Education

UNC leader looks back on her tenure at the one-year mark

A year ago, when Margaret Spellings arrived from Texas to become president of the UNC system, protesters at the Chapel Hill campus had a welcome rally that wasn’t very welcoming.

Early on, demonstrators yelled outside board meetings and occasionally showed up when she toured the 17 campuses. Now, a year later, Spellings seems to have quieted some of her critics, who feared a move toward “privatization” in higher education and questioned her commitment to LGBTQ issues and her past service on for-profit education boards.

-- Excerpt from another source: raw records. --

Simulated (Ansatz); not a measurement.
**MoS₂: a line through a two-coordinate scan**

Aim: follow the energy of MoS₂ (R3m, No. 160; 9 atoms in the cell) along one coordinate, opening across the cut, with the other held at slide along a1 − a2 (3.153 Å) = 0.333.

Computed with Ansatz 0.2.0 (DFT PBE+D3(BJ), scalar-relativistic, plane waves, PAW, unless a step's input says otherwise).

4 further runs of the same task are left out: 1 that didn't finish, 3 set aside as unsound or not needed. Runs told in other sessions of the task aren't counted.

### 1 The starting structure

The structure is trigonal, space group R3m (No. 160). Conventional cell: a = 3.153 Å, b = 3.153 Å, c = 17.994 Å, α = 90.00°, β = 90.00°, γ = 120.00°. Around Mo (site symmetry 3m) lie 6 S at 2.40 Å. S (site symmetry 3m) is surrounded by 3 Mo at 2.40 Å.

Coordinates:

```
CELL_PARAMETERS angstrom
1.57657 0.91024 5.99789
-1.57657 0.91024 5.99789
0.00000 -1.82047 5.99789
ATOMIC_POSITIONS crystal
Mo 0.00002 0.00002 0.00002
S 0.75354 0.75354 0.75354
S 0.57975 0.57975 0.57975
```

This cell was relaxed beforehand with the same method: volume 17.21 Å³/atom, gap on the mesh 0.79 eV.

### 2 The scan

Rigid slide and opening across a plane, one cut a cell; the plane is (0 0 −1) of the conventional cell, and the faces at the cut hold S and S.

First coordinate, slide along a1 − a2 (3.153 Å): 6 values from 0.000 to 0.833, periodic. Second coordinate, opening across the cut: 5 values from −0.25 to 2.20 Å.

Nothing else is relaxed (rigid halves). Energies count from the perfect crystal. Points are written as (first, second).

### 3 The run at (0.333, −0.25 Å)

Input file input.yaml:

“I think I’ve won some of them over, at least by my wanderings around in the farmers market and around town,” she said in an interview at her office Wednesday on the occasion of her one-year anniversary. “I hope so. I’ve tried hard to dispel some of the myths about me and to work hard to be a great advocate for this wonderful institution. I’ll leave that to others to determine, but it feels comfortable to me now.”

Spellings, the former U.S. education secretary under Republican President George W. Bush, spent her first year getting to know North Carolina, its people and the public campuses that serve 220,000 students. She is leading one of the state’s most treasured assets, a complex institution with a $9 billion annual budget, at a time when technology and demographics are shifting the higher education landscape.

She also had a major distraction from the get go – HB2, the law that has mired the state in legal and political turmoil and led to boycotts from major athletic tournaments. UNC has been sued over the law that limits local anti-discrimination protections and requires that transgender people use bathrooms that correspond to their gender at birth.

Spellings said she’d like to see a deal on HB2. “I would hope and would support the legislature restoring our ability to host athletic conferences and the various other things that happened prior to the enactment of House Bill 2,” she said. “As I’ve said many times, we’ve been caught in the middle between federal laws and policies and state laws. We’re good public servants who just want a resolution to this, while maintaining our strong, strong commitment to a very diverse student body that’s frankly very reflective of the population of North Carolina.”

She expects now to turn her attention to implementing the UNC Board of Governors’ newly adopted strategic plan, which aims to increase low-income and rural students, while improving graduation rates and producing more graduates in high-need fields such as health care professions. She’s been seen in the halls of the legislature in recent weeks, shaking hands with lawmakers and occasionally tweeting photos of her meetings with them.

In the past year, the legislature has driven the major changes in public higher education, including the N.C. Promise plan that sets tuition at $500 a semester for in-state students and $2,500 for out-of-state students at three UNC campuses – Elizabeth City State, UNC Pembroke and Western Carolina University. Spellings said she supports that plan because it will improve affordability for many North Carolina families. “This is going to be a terrific value for our citizens,” she said, “but also a terrific education.”

While she applauded lawmakers for the action and for the accompanying new funding, legislative involvement has caused angst for others. A systemwide group, the Faculty Assembly, recently contacted the university’s accrediting agency to report “serious concerns about the implications” of legislative and board actions that could undermine and interfere with the authority of the president and campus leaders. The tuition plan was cited, as was the 2015 decision by the board to close three university centers and institutes – an action that many viewed as a threat to academic freedom.

This week, the board will discuss another controversial idea – banning the UNC law school’s Center for Civil Rights from filing lawsuits. Spellings was careful not to take a stance on the question Wednesday. “We need to learn more,” she said.

Another thing on the board’s agenda this week: a performance review of the president.